Josh Birnbaum, the former Goldman Sachs Group Inc. trader instrumental in the bank’s bet against the U.S subprime mortgage market in 2007, posted a 30 percent gain this year in his hedge fund, according to a person familiar with the matter.
Tilden Park Capital Management LP, based in New York with $1.1 billion in assets, rose 6 percent in September, amid winning wagers on securities backed by the loans to borrowers with poor credit, said the person, who asked not to be identified because the fund is private. Steve Bruce, a spokesman for Tilden Park, declined to comment on the returns.
Brevan Howard Management LLP, D.E. Shaw & Co. and Angelo Gordon & Co. are among a growing number of funds that have started pools of capital this year to invest in mortgage securities that lack U.S. government backing. They have been lured to the almost $1 trillion non-agency mortgage bond market in part by property prices that are stabilizing after the biggest real estate crash since the 1930s. The entrants have only marginally diminished the number of opportunities, Birnbaum, 40, said in a telephone interview last week.
“There’s billions of dollars of bonds trading a week and they are hotly debated by people who trade them,” said Birnbaum, who declined to comment on his fund’s returns. “That produces an opportunity to make money in this space because valuation opinions are vastly different.”
Residential mortgage securities that lack U.S. government backing comprise the largest portion of Tilden Park’s portfolio, Birnbaum said. In addition, the fund trades mortgage debt supported by the government, commercial mortgage bonds and asset-backed securities. The fund also invests in equities, corporate credit, currencies, interest rates and volatility, which are primarily used for offsetting trades, or hedges.

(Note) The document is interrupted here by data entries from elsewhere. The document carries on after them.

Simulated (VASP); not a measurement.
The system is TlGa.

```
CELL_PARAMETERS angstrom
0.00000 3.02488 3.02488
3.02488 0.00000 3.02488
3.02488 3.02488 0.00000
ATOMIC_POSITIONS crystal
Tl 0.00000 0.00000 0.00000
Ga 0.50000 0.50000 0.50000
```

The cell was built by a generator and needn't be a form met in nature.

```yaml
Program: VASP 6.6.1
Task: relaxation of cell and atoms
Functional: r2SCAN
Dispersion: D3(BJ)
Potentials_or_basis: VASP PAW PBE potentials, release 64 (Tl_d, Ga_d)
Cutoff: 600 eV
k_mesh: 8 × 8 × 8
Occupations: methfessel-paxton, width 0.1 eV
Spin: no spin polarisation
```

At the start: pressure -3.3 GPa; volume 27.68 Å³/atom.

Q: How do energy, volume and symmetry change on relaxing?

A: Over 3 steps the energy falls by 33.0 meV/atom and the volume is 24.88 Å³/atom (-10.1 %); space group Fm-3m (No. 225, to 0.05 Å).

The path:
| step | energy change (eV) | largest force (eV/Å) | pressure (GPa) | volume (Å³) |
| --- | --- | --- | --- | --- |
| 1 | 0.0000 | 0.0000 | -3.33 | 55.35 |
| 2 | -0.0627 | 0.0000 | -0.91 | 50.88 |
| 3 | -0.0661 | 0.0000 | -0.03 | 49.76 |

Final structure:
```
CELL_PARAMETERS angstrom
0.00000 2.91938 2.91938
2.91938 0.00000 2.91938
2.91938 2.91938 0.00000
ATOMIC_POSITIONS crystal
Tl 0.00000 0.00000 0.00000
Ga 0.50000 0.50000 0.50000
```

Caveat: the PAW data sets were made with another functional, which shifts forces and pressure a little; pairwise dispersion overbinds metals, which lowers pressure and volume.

Apart from a recovery in the real estate market, hedge funds have sought opportunities in mortgage bonds as projected yields exceed those for corporate debt even with record defaults priced in, and amid expectations that Europe’s banks will sell assets cheaply to bolster capital.
Housing is recovering as the Federal Reserve’s buying of government-backed mortgage securities and Europe’s debt crisis depress bond yields, driving U.S. home-loan rates to record lows. The market is also being bolstered by funds scooping up foreclosed properties to rent out.
U.S. home prices rose 1.2 percent in July from a year earlier, the biggest 12-month jump since August 2010, according to an S&P/Case-Shiller index that gauges property values in 20 metropolitan areas. The measure fell 35 percent from the peak in July 2006 to February 2012.
“Some of these recovery plays are compelling,” Birnbaum said. “When I think about the opportunity set in this market today, versus at the beginning of the year, I think it’s overly simplistic just to look at the rally in prices; you’ve got to look at marked improvements in the property markets and borrower behavior that account for much of the price gains.”
Tilden Park’s projections for housing are “significantly more constructive” now than they were a year ago, he said.
Birnbaum and Jeremy Primer, who had worked together at Goldman Sachs, founded Tilden Park in 2008. They began managing capital in 2010, after building the firm’s investment analytics and risk management. It employs 13 people and is named after a hilltop idyll of fragrant eucalyptus and bay laurel in Birnbaum’s native Berkeley, California.
In April 2010, the U.S. Senate Permanent Subcommittee on Investigations questioned Birnbaum, Goldman Sachs’s Chairman and Chief Executive Officer Lloyd C. Blankfein and five others who at the time were current and former employees of the bank, about their duty to clients and the ethics of betting against the housing market in 2007 as the bank sold mortgage-linked securities to customers.
The hearing happened 12 days after the Securities and Exchange Commission sued New York-based Goldman Sachs for fraud in a case that the firm settled for $550 million in July 2010. Birnbaum was not accused of wrongdoing.
The congressional panel in a later report described Birnbaum as “one of the chief architects of Goldman’s big short.” It quoted from an October 2007 internal presentation in which he wrote that the company’s bets were no longer “a hedge” by June of that year.
Birnbaum declined to comment on the hearing and report. Goldman Sachs has said its traders were acting as market makers and didn’t have an obligation to disclose their position to clients.